Desperation is setting in for the Bears.

Or maybe despair.

Their Super Bowl aspirations have fizzled, and the conversation pivots to whether they can grind out enough victories merely to make the playoffs.

Even that seems like a reach after their absolute dud Sunday against the Saints. Coming off their bye week and facing an opponent missing its best two offensive players, the Bears fell flat in a 36-25 loss at Soldier Field.

The Saints led 36-10 until the final three minutes, when the Bears scored a touchdown, recovered an onside kick and scored another touchdown to make the final slightly less humiliating.

No one is fooled by that, and no one is fooled by the Bears anymore. This is the rock bottom of Matt Nagy’s time as their coach. Well, they hope it is, at least.
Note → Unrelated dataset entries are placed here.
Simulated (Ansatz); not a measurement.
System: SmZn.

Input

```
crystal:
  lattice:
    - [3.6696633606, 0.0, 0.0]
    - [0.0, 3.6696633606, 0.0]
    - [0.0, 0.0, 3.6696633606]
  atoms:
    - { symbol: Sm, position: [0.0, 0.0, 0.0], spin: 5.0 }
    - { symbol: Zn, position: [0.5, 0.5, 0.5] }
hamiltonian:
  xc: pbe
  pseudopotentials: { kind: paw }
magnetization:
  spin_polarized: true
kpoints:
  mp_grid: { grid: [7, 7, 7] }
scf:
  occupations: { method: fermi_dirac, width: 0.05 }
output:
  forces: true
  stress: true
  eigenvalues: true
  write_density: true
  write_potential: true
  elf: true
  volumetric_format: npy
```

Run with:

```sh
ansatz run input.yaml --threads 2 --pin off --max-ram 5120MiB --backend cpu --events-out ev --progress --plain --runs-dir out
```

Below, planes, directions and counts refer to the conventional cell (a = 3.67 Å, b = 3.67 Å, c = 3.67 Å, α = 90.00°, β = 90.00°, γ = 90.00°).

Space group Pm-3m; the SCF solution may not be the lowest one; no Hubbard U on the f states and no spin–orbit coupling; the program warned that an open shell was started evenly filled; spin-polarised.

Nagy is relentlessly optimistic, but even he can’t put a silver lining on a season marked by sluggish losses and unimpressive victories. And he senses the negativity closing in.

In response to a question about the Bears’ feeble running game, he veered into a speech about the broader danger he fears.

‘‘As Negative Nelly as this will be at 3-3 for us right now, I get it,’’ he said in an unusual postgame news conference in which he ranged from flummoxed to irritated to upbeat. ‘‘I’m the one that’s gonna have to answer to y’all all the time about the negativity of what’s going on. Got it.

‘‘But we need to stay together. We’re not gonna let anybody around here pull us apart, I promise you that. We will come together with answers. And with every week that goes by, we do need to know that time is of the essence. But being 3-3, here’s what I’ll tell them. You ready? I’ll say: ‘Horse blinders and earmuffs.’ Don’t listen to anything outside because, right now, it’s not gonna be good, you know?

‘‘What happens is people from the outside pull you down, and the last thing that anybody’s gonna do — whether it’s you guys or anybody else outside — is you’re not pulling us down. We’re gonna be positive and we’re gonna fight through it because that’s what winning teams do and that’s what positive people do.’’

Keep in mind this speech is coming after six games. Things are this bad, this early.

Nagy might want to skip the rest of this because, both as a point of fact and a big-picture observation, this isn’t a winning team.

The sight of players swaggering into Bourbonnais and talking openly about the Super Bowl feels like another world after watching this meager offense stagger to three-and-outs.

Consider that the Bears would have to go 7-3 the rest of the way just to reach 10 victories. There’s no evidence they’re capable of that.

The best they’ve looked was in a 16-6 victory last month against the Vikings, the game in which quarterback Mitch Trubisky got hurt and the defense was overwhelming.

That defense has been leaky the last two games, as the Raiders and Saints put up the two highest-yardage totals in regulation of the last two seasons against the Bears.

The offense was worse. Two weeks of self-scouting, retooling and wearing out dry-erase boards in Halas Hall got Nagy nowhere. And it has hit a point where no one can claim getting Trubisky back on the field is helpful.

The offensive numbers were nauseating, and Trubisky was as bad as ever. Before the late frenzy, he was 20 of 35 for 119 yards and a 63.9 passer rating.

If that sounds bad, get a load of the running attack. Is ‘‘attack’’ the right word? The Bears ran for 17 yards.

‘‘You can’t run for 17 yards in the NFL and think you’re going to win a game, you know?’’ Nagy said. ‘‘You should get 17 yards on one run play.’’

Nagy lamented the Bears’ failure to ignite the running game early, but he calls the plays. They ran five times in the first half.

What possible excuse do the Bears have for being unable to run when they have a mobile quarterback, a well-paid offensive line and highly touted running backs? Nagy has to be able to explain this.

‘‘I would love to,’’ he said. ‘‘I would. I wish I — I would love to. You’re right. But I don’t know what to tell you.’’

There’s a lot the Bears don’t know right now. The only certainty is that this season already has gone wildly off-track.